There isn’t a lot of data available, so choosing the most appropriate plan can be a difficult decision to make. HSA assets are growing: total accounts grew to 23.4 million at the end of June, 2018, up 11.2% from the same time on year before, according to Devenir, an HSA research firm. Total assets in plans were close to $10 billion. Most of the growth is attributable to employer sponsored HSAs which accounted for 42% of new HSAs opened through June, 2018 also from Devenir research.
How do you decide which HSA is best for you? Your employer may offer an HSA with a contribution made on behalf of employees who elect a high deductible health insurance plan. You certainly should enroll in this HSA if eligible so that you will receive that benefit. Depending upon the investments options available in this HSA, you may want to select another HSA for your own contributions. There is no requirement that you use an employer sponsored HSA for your own contributions. If you are a participant in a high deductible plan and don’t have an HSA at work, many financial institutions offer HSAs to eligible individuals and families.

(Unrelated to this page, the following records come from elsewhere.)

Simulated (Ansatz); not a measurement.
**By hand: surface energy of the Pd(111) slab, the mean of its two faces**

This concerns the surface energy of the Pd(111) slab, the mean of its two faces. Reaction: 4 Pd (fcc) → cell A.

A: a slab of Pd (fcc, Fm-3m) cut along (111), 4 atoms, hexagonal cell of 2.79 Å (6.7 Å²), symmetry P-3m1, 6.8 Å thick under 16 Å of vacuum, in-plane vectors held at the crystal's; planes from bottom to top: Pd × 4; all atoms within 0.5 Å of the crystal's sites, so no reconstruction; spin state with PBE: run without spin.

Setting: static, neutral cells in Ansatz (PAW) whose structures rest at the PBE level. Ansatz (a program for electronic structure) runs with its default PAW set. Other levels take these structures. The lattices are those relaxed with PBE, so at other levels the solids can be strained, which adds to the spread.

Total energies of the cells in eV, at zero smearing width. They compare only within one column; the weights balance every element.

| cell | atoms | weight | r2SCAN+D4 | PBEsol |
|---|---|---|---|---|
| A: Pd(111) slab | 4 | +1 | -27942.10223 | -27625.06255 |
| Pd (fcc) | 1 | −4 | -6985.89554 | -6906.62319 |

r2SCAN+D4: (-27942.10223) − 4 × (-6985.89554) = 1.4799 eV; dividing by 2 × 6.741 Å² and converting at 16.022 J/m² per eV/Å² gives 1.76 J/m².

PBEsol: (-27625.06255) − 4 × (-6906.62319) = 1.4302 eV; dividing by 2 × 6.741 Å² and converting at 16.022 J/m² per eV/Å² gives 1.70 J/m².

One important variable when selecting an HSA is whether you intend to use funds for current expenses or save them for retirement. Fees vary among HSAs and can be significant. People who expect to spend these accounts should pay special attention to maintenance fees, limited additional fees and reasonable interest rates on deposits. A variety of investment products coupled with maintenance fees will impact an HSA owner saving for retirement. The individuals who view HSAs as investment accounts will have different fees and investment requirements. An HSA can become an integral part of the health care component of a broader financial plan focused on retirement.
in 2019, HSA contribution limits have increased to $3,500 for individuals and $7,000 for families. Maximum catch up contributions for people over age 55 remain at $1,000. Employer contributions are included in these limits. Also, the House passed two HSA-related bills in 2018, but the Senate has yet to vote on them. These bills would expand eligibility, HSA contribution limits and allowable expenses.